Who Wants My JUMBO Loan?
If you speak with almost any residential mortgage broker, they are aiming for two numbers: $417,000 and $625,500. These two numbers represent the upper limit caps for loan sizes that Fannie Mae and Freddie Mac have determined to be “eligible” and “acceptable” for “conforming, high balance conforming, and agency financing.” Once you reach the higher limit, you venture into another domain known as “non-conforming” or JUMBO financing. Given that 90% of all mortgages are now squeezed into conforming parameters, JUMBO loans, though lucrative for their size and commensurate commissions, are harder to close than conforming ones. In many cases, jumbo loans are harder to sell for the banks that originate them. Therefore, how should a borrower and their banking partner respond to this scenario? Let’s consider what is currently occurring in the marketplace.
By and large, most banks “churn and burn” mortgage paper, which means that they originate loans to earn income from the spread and associated fees, throw them into a pool of mortgages of similar characteristics, package them with an investment bank, and then sell to investors as mortgage backed securities. This process is similar to any other stock or bond. However, the paradigm has quickly shifted. In the past, nearly half of all JUMBOs were originated, sliced, diced, and sold to the investing public. Now, in the first half of 2014, not even 5% of JUMBOs were securitized. Amazingly, banks are starting to “hold their paper.”

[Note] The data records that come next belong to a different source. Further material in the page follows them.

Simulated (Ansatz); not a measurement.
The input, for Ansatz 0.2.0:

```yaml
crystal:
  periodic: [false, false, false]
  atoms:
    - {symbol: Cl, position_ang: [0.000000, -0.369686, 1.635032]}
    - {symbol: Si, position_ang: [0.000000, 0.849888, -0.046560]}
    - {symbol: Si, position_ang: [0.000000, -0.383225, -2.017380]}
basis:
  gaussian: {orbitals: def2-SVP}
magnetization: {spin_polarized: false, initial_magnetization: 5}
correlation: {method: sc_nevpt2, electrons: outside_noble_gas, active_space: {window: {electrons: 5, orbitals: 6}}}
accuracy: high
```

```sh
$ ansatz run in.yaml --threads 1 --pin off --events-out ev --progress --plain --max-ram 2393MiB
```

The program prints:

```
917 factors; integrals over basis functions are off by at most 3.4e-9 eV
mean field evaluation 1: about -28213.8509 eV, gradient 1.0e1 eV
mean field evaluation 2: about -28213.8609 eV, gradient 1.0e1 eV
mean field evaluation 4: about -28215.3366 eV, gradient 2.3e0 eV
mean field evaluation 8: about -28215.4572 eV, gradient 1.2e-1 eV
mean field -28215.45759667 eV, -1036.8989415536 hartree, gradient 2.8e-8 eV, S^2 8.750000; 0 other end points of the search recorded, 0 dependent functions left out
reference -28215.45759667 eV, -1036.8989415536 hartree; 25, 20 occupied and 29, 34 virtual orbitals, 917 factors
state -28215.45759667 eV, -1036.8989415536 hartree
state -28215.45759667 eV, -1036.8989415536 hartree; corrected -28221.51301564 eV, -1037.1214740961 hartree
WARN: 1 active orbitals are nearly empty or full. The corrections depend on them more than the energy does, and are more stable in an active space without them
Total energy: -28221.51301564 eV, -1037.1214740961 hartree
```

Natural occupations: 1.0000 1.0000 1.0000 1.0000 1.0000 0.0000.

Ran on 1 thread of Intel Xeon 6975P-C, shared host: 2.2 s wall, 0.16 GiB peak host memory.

With a cost of capital priced below 1%, banks are making a nice sized spread on loans that are relatively low risk. The math is easy–they charge 4.25% interest on the loan and pay .85% interest (if that), on an interest bearing checking account. They keep the 3.4% difference. Moreover, they are mining the loan applications of borrowers and cross selling services. One may ask– why securitize and just sell off, when you can hold and cross sell products such as checking accounts, money management services, controlled disbursements, credit cards, lines of credit, foreign exchange, and any other service that a banking institution could offer a client, particularly a wealthy one.
If banks aren’t squeezing loans to fit the Fannie/Freddie model, they are reviewing their own credit policy, which for the right borrower or situation can be quite flexible; especially if the chief credit officer has the authority to show latitudinal discretion on loans placed in the bank’s portfolio. But, the bank’s size does matter. All of the banks are getting into the “hold the JUMBO” game. Wells Fargo, BofA, and US Bank, are all in the process of increasing their private client services/wealth management divisions, and the JUMBO is a great way to mine for new prospects at a low cost. If the loan officer creates goodwill along the way, the transition into more products for the bank could be huge.
Regional and local players are jumping into the game as well. They may not have the capacity to offer large-scale private client services as many of the money center banks, but regional and local players have stepped up their game with regards to expanding services offered to business owners. Many regional and local banks have very effective small business departments and are more nimble (and preferred) for servicing the needs of an entrepreneur. With a JUMBO as a lead in, the product mix with a smaller bank will expand to lockbox, letters of credit, and other cash management, but with a small town touch, local flair and an expertise that a larger institution may not be able or wanting to provide. With that, you can see why even if the securitization market is not crying for JUMBO mortgages, there are others who are salivating to get a loan such as these on the books and aim for auxiliary sales.
So if you don’t fit within Fannie or Freddie’s black box of guidelines, don’t worry–you have options. Strong borrowers with good credit and great assets are valuable commodities to other institutions that aren’t looking for a “one-off” transaction, but instead are looking for a long-term relationship. It goes without saying that the JUMBO market is huge. The loan sizes are huge, as well as the incomes of the borrowers, but nowadays, so too are the alternatives available for closing the loan and servicing the borrower thereafter.